As the anger continued into late 2009, Obama and his hand-picked team of Wall Street-supported advisers (Robert Rubin, Larry Summers, Tim Geithner) and those with strong Wall Street connections (Rahm Emanuel, Valerie Jarrett, and others) woke up and realized that unless the president somehow addressed the public's outrage, it would be more than just those annoying Tea Party activists who would be voting against him and his buddies in Congress when the midterm elections came around the following year. And so Barack Obama, who had sounded so moderate, so reasoned, to Larry Fink, Jamie Dimon, and Tom Nides, all of a sudden began sounding like the guy who'd palled around with Bill Ayers and Reverend Wright for all those years back in Chicago. Instead of trying to work with them as promised, the president started using the bankers who had put him in office as his whipping boys the minute he needed them to advance his faltering political agenda.
The real change occurred in late 2009, around the same time the White House conducted a poll that showed Obama's approval ratings were slipping. The same poll found that nearly 90 percent of the people surveyed, on both the far left and far right, had a negative opinion of Wall Street, much higher than the president's number.
The polling came as Obama had been holding frequent meetings with Dimon over the state of the economy. In those private meetings, Obama sounded like a man from the Robert Rubin school of Wall Street-friendly economics: The best way to help the economy flourish is to help Wall Street banks succeed. The two met so frequently that the speculation about whether the president was considering appointing Dimon to replace current Treasury secretary Tim Geithner began to feel like a done deal in Washington and on Wall Street. Despite the rumors, the president has unswervingly supported Geithner, and his political adviser David Axelrod has even dismissed talk of a Dimon appointment by chalking the relationship up to nothing more than mutual admiration. “Don't these people realize,” he said of the rumormongers, “they [Dimon and Obama] have a man crush on each other?”

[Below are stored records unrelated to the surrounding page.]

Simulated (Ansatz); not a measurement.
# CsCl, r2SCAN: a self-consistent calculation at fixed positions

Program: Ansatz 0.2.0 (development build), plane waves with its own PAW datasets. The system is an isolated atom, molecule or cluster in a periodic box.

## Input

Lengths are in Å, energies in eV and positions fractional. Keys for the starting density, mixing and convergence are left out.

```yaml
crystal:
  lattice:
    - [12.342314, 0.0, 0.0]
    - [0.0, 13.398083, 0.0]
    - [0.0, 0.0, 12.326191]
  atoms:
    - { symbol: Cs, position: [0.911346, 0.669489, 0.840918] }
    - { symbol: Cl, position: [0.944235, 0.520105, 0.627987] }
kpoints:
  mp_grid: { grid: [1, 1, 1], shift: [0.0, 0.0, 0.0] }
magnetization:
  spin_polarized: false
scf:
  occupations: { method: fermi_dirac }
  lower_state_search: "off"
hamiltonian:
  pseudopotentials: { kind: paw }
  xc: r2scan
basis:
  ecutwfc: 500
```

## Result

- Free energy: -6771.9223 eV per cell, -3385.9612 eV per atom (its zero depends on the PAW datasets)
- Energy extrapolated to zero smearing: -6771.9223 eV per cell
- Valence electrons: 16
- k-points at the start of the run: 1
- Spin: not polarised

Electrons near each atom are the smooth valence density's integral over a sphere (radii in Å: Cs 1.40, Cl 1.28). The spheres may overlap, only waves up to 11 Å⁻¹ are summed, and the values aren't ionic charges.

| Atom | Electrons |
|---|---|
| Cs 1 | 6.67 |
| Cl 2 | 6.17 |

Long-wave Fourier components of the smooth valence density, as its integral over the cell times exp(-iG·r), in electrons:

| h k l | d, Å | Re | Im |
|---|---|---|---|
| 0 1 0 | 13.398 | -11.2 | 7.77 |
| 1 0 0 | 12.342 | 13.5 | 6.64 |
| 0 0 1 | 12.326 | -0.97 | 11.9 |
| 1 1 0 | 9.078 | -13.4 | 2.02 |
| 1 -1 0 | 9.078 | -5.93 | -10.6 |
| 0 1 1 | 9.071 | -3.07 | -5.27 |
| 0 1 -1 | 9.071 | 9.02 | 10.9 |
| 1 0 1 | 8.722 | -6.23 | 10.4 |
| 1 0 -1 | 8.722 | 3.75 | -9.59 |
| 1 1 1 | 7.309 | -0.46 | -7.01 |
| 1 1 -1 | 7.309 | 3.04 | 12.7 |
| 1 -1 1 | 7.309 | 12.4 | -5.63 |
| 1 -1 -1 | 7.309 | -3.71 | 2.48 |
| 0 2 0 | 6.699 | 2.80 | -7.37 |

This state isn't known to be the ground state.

Robert Rubin had been meeting with Obama as well, and the worst thing he could say about the new president wasn't that he seemed to hate Wall Street. Quite the contrary: He seemed to appreciate what a strong banking system could do, namely advance the liberal agenda by packaging mortgages into bonds so the government could grant home loans to people who couldn't afford them.
No, the worst thing Rubin thought about Obama was that he relied too heavily on advice from relative neophytes when it came to economic and financial matters. Among those people was Valerie Jarrett, a longtime Chicago attorney and lobbyist and friend of Obama's who was now ensconced inside the White House and influencing many of Obama's economic decisions.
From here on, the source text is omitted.